It started out fine. I woke up early. I enjoyed my morning pot of coffee, got ready, and headed up the hill. That's when I got the feeling that things were going to take a turn for the worse. A bus was taking off as I got close to my stop. It was mine. I'd missed it. So I waited. A few busses came and went, but none for the route I needed. Then, in the distance, I saw the right bus. I hailed. He was packed, so I just kept on going. So I waited. Soon, instead of being early, I was going to just be on time. A driver finally picked me up.
Once in San Jose, I bolted for the Heredia bus stop. When I got there, the bus was still waiting for passengers. It was about 10 minutes before we had enough people to take off. I tried not to look at my watch. No sense in worrying about it, I told myself. We hit a ton a traffic. Now I was moving from "on time" into "late."
Sure enough, by the time I made it to my school, I was about 2 minutes late for the start of class. That's fine by Tico time, but I had things I needed to prepare. I rushed around, trying to talk to my students while making copies and getting ready. I was frustrated, but couldn't complain to the group. I just apologized and dove into the lesson. As fate would have it, one of my first activities involved a poem entitled, "A Very Bad Day."
As I was covering a grammar point, one of the administrators came into the room and passed out a class (and teacher) evaluation to the students. This further frustrated me for several reasons. First, this evaluation was supposed to be given out after the third week, not at the start of the second week. The students haven't had enough classes to properly evaluate anything at this point! Second, it should've been given out at the end of the class, not the beginning. This was a major disruption. They kept working on it while I was trying to get them to focus on my activities. And finally, it was obviously a bad day for me, personally. I wasn't giving my best performance as a teacher. But of course, since they were filling out the form today, it would be fresh in their minds. Fan-tas-tic. Grrr.
After class, I had to go to the bank to open an account so I could get direct deposit set up. Given my minimal grasp of Spanish, I wasn't looking forward to attempting this. My need to get paid overpowered my fear. I walked to the bank and saw that it didn't open until 1pm, so I had to kill an hour. I decided to go to the park. I figured that'd be a good place to relax, read, and work on my lesson plans. Not today. Today, a beggar decided to screw with me. I ignored him, but then another one came and sat down right next to me. They both spoke English. Why do the bums speak English? I got up to leave since it was time to stand in line at the bank anyways. As I was walking by, the first bum yelled at me, "Whatsa matter, can't give a few coins to help some poor Costa Ricans?!" Ugh. I didn't need that crap. Not today.

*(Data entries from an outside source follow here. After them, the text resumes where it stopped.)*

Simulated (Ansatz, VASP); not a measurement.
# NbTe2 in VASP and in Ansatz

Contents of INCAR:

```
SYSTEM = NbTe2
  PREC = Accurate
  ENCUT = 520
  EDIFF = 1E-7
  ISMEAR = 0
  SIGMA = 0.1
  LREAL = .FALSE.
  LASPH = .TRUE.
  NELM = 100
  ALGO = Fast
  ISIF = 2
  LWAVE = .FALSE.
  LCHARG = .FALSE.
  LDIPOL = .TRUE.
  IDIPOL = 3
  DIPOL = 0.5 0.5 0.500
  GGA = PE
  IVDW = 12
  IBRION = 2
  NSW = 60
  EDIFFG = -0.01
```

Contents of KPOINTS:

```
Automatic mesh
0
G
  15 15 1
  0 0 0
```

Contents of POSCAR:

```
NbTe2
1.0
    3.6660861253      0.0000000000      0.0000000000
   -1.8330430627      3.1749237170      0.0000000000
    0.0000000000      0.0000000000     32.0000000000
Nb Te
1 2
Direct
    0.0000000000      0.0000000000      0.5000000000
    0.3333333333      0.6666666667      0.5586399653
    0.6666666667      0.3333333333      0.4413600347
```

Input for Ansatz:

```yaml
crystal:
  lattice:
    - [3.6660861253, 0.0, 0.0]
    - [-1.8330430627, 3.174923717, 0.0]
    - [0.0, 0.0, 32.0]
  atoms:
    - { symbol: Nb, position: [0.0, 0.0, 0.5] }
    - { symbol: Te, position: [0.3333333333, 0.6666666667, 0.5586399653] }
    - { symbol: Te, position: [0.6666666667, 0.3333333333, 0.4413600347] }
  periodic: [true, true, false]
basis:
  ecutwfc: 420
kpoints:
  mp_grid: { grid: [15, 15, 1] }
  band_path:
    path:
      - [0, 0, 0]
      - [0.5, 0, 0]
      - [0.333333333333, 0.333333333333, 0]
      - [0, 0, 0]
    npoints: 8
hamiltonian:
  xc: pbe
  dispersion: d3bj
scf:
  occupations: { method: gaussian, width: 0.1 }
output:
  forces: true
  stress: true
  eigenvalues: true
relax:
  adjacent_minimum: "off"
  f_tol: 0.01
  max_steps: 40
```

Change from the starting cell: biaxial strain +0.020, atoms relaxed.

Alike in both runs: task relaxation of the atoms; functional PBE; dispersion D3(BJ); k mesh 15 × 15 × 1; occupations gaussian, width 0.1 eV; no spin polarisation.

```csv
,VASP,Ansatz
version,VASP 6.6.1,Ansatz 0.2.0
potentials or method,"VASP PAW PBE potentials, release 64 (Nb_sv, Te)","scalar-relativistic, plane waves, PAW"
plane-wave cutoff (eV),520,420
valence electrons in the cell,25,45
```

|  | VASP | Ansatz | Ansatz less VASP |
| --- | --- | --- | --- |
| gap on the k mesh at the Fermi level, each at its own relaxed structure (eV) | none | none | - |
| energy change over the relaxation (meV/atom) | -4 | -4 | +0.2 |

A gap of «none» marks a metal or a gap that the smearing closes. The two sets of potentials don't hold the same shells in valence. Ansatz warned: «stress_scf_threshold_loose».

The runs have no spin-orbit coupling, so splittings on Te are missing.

At the bank, I walked upstairs as I was instructed to do. Another teacher had given me a couple of names of bank employees I should talk to. But I ended up in the credit card application area. I was led back downstairs where I was told to wait in another line. Aha. There was a sign in this area that I figured out meant "new accounts." My informants at the school were apparently misinformed. When my number came up, I sat down and immediately launched into my gringo introduction: "Buenas tardes. Hablo un poquito espanol. Necesito una nueva cuenta bancaria." Then I handed her the letter of sponsorship from the school. You see, it's not easy for a non-resident to get a bank account. I needed an employer to vouch for me. I think the letter did more to explain my situation than my pathetic attempt at Spanish did. Either way, we started filling out forms. I handed over my passport and a utility bill. You need to show a utility bill for nearly everything. Another teacher said he had to have a copy even to get a membership at a video rental shop. The nice lady asked me a few questions. Each time, I had to lean closer, not because I didn't understand, but because she spoke too softly. But each time, she followed up with English. So it all worked out. Eventually, after signing my name a few dozen times, I was given my account number and told to come back in two days to get my ATM card.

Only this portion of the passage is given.